RENEE MONTAGNE, host:
Southwest Airlines is facing questions over its safety record after an incident last Friday afternoon. One of the company's jets developed a five-foot long hole in its roof while in-flight. The jet made an emergency landing in Yuma, Arizona. Now inspectors have found small cracks under the surface of three other planes.
Over the weekend, the airline grounded dozens of jets and canceled hundreds of flights. Southwest says none of the passengers or crew onboard Friday's flight received serious injuries. But as NPR's Jeff Brady reports, the experience was harrowing.
JEFF BRADY: Southwest flight 812 took off from Phoenix, headed for Sacramento on Friday afternoon. Shawna Malvini Redden says she had a window seat in row 8. Less than 20 minutes into the flight there was a very loud pop.
Ms. SHAWNA MALVINI REDDEN: It sounded like a gunshot.
BRADY: Redden says she covered her ears and felt air rushing around her.

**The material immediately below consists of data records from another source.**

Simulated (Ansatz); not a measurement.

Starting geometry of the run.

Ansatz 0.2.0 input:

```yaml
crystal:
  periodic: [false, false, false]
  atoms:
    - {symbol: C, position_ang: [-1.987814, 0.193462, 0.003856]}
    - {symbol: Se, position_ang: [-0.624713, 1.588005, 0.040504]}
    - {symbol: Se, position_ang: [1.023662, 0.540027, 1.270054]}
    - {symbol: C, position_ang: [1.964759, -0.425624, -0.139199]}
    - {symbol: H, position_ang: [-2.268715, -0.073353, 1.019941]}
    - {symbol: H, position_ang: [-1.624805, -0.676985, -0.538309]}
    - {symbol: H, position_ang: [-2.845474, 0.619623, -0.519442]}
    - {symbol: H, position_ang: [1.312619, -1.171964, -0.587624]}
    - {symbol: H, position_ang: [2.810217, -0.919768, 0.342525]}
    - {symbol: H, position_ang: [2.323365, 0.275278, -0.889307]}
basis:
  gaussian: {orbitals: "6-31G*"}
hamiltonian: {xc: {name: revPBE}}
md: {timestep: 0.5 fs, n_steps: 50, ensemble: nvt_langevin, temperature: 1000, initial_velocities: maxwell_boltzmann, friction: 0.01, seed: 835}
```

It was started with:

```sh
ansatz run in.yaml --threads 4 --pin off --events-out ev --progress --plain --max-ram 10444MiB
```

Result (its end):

Ms. REDDEN: The masks dropped down and I remember feeling, you know, shaky and little light-headed, trying to put my mask on, and my heart beating out of my chest.
BRADY: At about 34,000 feet the plane lost pressurization, that's why the oxygen masks dropped. Behind her, Redden says there was a ceiling panel ripped open and passengers could see outside. Redden turned to the man sitting next to her.
Ms. REDDEN: I just remember looking at him and thinking, you know, if we're going down I need to hold this guy's hand, so I grabbed his hand and we just held hands and prayed for a few minutes. But luckily, we were able to get, you know, down to 10,000 feet to a lower altitude and we didn't need the masks anymore.
BRADY: After the plane landed in Yuma, Arizona, Southwest flew her on to California. While she's happy to be safe, the drama continues for the airline.
Mr. JIM HALL (Former chairman, National Transportation Safety Board): Southwest, of course, has had issues in the past, with the roof and fuselage of their aircraft.
BRADY: Jim Hall was chairman of the National Transportation Safety Board during the Clinton Administration. Two years back, he says a Southwest flight made an emergency landing. It had a hole about a foot long in the fuselage. Both incidents involved Boeing 737-300 aircraft.
Mr. HALL: When I heard it was a 737-300 I knew that it was an aircraft that had been around a while and had a number of miles on it.
BRADY: Southwest says the plane is 15 years old - about four years beyond the average age of the airline's fleet. Southwest Spokeswoman Linda Rutherford says this plane was not too old to be in service.
Ms. LINDA RUTHERFORD (Spokesperson, Southwest Airlines): Both in terms of its age - it was delivered in 1996 - and in terms of it cycles it's a relatively young airplane. And a cycle is a take-off and a landing.
BRADY: Cycles are important because they're stressful on a plane and Southwest jets undergo more cycles a day than aircraft from most other airlines. Short turn-arounds are part of the company's reputation for being efficiently run.
Some have speculated that since Southwest squeezes more out of its aircraft, that might play a role in an incident like this. But spokeswoman Rutherford says that's not a factor.
Ms. RUTHERFORD: While we have a high utilization of our aircraft fleet, we obviously have been complying with whatever maintenance intervals might be required as a result.
BRADY: Still, Southwest has been in trouble for maintenance issues in the past. In 2009, the airline agreed to pay a $7.5 million fine for failing to perform mandatory inspections on nearly 60,000 flights. The company says it's cooperating with federal investigators looking into this incident.